Knowledge Graphs for Earthquake Data

William Davis

09 November 2022

3 min read

Earthquakes are irregular and devastating natural hazards that affect many regions of the world. Seismology is the scientific, data-driven study of earthquakes.

The field aims to record earthquakes with seismometers and assemble catalogs of past earthquakes, quantifying their spatial distribution, temporal occurrence, and magnitude. With this information, it is possible to forecast the likelihood of future earthquakes, assess hazards, and inform impactful decisions.

However, there are some frustrations when working with seismic data. Firstly, there are many competing data formats used by different institutions. These different standards make it difficult to combine multiple sources of information.

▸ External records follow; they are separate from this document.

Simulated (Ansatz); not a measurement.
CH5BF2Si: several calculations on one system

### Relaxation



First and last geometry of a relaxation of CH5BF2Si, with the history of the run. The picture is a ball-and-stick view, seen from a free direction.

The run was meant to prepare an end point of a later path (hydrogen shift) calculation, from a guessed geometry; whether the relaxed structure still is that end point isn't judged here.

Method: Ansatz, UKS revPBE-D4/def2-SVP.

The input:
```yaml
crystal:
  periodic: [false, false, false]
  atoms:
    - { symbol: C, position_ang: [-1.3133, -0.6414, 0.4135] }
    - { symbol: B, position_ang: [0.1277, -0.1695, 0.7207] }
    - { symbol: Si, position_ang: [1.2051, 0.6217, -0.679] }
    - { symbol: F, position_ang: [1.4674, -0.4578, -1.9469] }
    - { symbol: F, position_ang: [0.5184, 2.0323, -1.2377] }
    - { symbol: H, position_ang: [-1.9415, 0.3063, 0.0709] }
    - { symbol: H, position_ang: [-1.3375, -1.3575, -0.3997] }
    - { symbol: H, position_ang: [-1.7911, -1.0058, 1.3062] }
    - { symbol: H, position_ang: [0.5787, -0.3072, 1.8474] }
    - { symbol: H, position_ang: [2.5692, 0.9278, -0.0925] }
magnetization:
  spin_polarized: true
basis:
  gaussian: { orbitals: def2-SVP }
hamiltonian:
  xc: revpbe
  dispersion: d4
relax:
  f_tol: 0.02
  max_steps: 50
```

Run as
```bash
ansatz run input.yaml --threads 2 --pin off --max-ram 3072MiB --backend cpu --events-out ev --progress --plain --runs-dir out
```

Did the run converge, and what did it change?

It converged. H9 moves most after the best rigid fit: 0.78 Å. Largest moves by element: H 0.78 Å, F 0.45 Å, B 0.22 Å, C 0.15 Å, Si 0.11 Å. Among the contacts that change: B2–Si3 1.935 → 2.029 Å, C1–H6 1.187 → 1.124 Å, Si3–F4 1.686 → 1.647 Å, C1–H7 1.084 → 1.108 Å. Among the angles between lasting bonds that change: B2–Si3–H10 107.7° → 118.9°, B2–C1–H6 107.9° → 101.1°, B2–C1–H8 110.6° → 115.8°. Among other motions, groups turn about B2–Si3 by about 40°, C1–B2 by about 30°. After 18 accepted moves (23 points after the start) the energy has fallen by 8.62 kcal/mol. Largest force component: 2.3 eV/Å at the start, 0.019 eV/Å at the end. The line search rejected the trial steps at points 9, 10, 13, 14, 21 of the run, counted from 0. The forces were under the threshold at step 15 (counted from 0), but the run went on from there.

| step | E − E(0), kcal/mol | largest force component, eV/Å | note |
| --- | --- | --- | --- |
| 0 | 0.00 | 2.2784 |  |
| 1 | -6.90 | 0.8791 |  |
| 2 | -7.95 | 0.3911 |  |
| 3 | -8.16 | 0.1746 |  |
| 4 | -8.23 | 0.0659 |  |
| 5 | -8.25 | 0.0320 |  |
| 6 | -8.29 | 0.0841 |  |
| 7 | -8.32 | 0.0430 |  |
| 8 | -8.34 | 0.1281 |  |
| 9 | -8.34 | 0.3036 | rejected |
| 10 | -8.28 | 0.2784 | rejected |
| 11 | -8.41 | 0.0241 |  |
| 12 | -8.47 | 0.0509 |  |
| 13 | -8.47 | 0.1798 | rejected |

Furthermore, many tools for handling seismic data use imperative languages, only supporting simple queries. Despite these difficulties, the information conveyed by seismic data tends to be well structured and hierarchical.

These frustrations and opportunities motivate a fresh, modern approach to seismic data, with a relational knowledge graph framework and RelationalAI's declarative querying language, Rel.

Relational Knowledge Graphs

To approach this problem, I used Rel to construct relational knowledge graphs for two types of seismic data:

  1. Seismometer metadata, and
  2. Earthquake data.

Seismometer metadata contains information like the geographic locations of seismometers, and their temporal operational extents. On the other hand, earthquake data (or catalogs) record the locations and points in time where earthquakes have happened.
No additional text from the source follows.